I discussed before how, if one wanted to meaningfully upscale images, one would need the computer to be an artist, inserting whole new details in order to truly create new pixels.
It now appears that Google has done just that: their Google Brain project upscales an 8 x 8 image 400% to create a 32 x 32 image with creatively added details. It uses a machine learning system to estimate what types of facial features, for example, to draw based on a low-resolution image that is assumed to be a face.
The system is in its early days, so the results are not quite yet ready for prime time, but the provided examples do a good job of demonstrating what the system will become. This is the kind of research that, on top of RAISR (mentioned in a recent post), really shuts the door on everyone else. Google is simply blowing right by its competitors.
I can even tell you what Google is going to develop next, and it will be amazing. I can do this not because I know anyone at Google, but because it is the obvious next step. Ready?
People have immediately pointed out — as I have done with fractals — that this new upscaler is not suitable for law enforcement because new pixels are dreamed up and therefore cannot implicate a particular person with certainty. They are correct, but this can be overcome.

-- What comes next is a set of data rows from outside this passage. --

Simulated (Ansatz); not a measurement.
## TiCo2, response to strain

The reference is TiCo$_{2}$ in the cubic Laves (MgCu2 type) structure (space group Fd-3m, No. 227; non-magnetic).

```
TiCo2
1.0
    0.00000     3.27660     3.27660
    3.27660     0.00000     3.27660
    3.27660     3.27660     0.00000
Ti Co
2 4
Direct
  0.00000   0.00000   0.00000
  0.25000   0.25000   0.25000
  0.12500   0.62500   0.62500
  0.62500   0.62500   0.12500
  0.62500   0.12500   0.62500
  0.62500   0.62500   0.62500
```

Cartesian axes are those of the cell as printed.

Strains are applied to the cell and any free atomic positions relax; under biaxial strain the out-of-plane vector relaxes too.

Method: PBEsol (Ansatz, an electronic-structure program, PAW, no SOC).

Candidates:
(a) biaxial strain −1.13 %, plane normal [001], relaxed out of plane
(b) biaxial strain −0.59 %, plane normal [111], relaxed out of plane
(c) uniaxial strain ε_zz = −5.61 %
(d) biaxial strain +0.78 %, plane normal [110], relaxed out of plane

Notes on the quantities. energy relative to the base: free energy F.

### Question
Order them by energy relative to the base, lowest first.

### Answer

A single frame of a surveillance video providing a low-resolution image of a person’s face is not enough, but if one takes several frames, then the information to reconstruct the face is available. Methods like SuperRes use optical flow but the pixel data must not move much from one frame to the next. What Google Brain can do, however, is use multiple frames to provide error correction even if the pixels have moved considerably. All the user needs to do is to tell the system how the person is oriented in each frame. The system makes an initial estimate, then sees if its guesses can be used on subsequent frames, and when those do not work, it revises prior estimates until its guess works for all the given frames. The basic idea is that, while many high-resolution images can be downsampled to produce one low-resolution image and thus produce an ambigious solution, only a far fewer set of high-resolution images can match a similarly numbered set of low-resolution images. The more frames, the better. One may not even require frames from the same video.
Needless to say, law enforcement will be interested, but Google has that market wrapped up. Competitors need not apply.